At Stampery we don’t use a single blockchain: we use both Bitcoin and Ethereum. Having strong immutability is crucial for us, and thus we leverage the blockchain with the highest computing power (Bitcoin). But it’s also important to have low latency and redundancy, which is crucial in case a catastrophic event affects Bitcoin. And that’s why we also use the Ethereum blockchain.
And now, the fork: Why we do support Classic?
When the Ethereum hard fork happened we had no doubt: for the moment we are staying on the Classic blockchain.

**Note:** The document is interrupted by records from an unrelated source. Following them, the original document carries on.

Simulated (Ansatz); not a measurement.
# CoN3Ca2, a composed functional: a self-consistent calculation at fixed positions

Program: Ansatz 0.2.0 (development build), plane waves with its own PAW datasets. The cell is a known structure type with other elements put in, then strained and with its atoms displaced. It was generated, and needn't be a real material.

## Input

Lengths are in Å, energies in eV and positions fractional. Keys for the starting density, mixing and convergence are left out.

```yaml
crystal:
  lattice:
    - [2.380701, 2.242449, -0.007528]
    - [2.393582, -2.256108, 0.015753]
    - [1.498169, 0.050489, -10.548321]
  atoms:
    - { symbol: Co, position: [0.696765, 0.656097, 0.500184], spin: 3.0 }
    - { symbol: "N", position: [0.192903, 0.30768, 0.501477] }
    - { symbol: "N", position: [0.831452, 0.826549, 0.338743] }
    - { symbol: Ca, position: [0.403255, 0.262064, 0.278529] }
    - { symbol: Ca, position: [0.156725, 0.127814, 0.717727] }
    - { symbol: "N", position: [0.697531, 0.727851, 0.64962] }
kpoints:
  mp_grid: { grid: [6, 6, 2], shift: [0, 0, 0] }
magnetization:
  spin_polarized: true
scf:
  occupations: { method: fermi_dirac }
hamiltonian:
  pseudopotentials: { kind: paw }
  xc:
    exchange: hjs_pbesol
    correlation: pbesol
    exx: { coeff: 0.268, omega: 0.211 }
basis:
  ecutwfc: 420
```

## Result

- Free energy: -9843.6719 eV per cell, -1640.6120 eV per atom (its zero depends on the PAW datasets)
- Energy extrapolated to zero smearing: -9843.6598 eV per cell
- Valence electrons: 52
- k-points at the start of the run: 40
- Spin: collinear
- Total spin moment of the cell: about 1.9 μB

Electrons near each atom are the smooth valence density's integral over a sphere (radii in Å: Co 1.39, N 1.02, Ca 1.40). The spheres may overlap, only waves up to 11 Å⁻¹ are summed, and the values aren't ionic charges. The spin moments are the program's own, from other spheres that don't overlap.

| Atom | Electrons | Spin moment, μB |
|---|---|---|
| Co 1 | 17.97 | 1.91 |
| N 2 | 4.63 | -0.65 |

Why? The answer is simple. For transactions to be final and unmodifiable, blockchains need to be immune to third party interference. This promise was completely broken by Ethereum. Hard forks should only happen when a catastrophic bug puts in danger the core values of the technology. In this case the consensus mechanism worked just fine. The blockchain was modified simply because a group of people lost too much money and they decided to bail themselves out.
This is completely unacceptable for Stampery because it creates a dangerous precedent. A powerful government might now decide to push for a hard fork that changes blocks in which we anchored data. They could claim “national interest” for doing so. Or a “too big too fail” corporation could force a fork because it wants to wipe all proof of some questionable process recorded on the blockchain. Because of this we prefer to anchor our data to a blockchain in which hard forks happen only when a protocol-level bug needs to be fixed.
Is this a final decision?
We are aware of the boldness of such a decision and the problems it may bring.
The Classic blockchain has a lower hash rate when compared to the forked Ethereum blockchain. But the risk is low: the data is also anchored to the Bitcoin blockchain, and there are near-zero chances of a 51% attack on the Classic’s blockchain happening at the exact same time of a catastrophic event hitting the Bitcoin blockchain.
We can’t deny we might eventually see a decline on the Ethereum Classic blockchain. In that case, we will just switch to a more secure blockchain that can offer fast blocks and relatively high adoption.
What Stampery cannot and will not support is a blockchain in which transactions can be erased, reversed or modified by third parties when the core technology is working just as expected.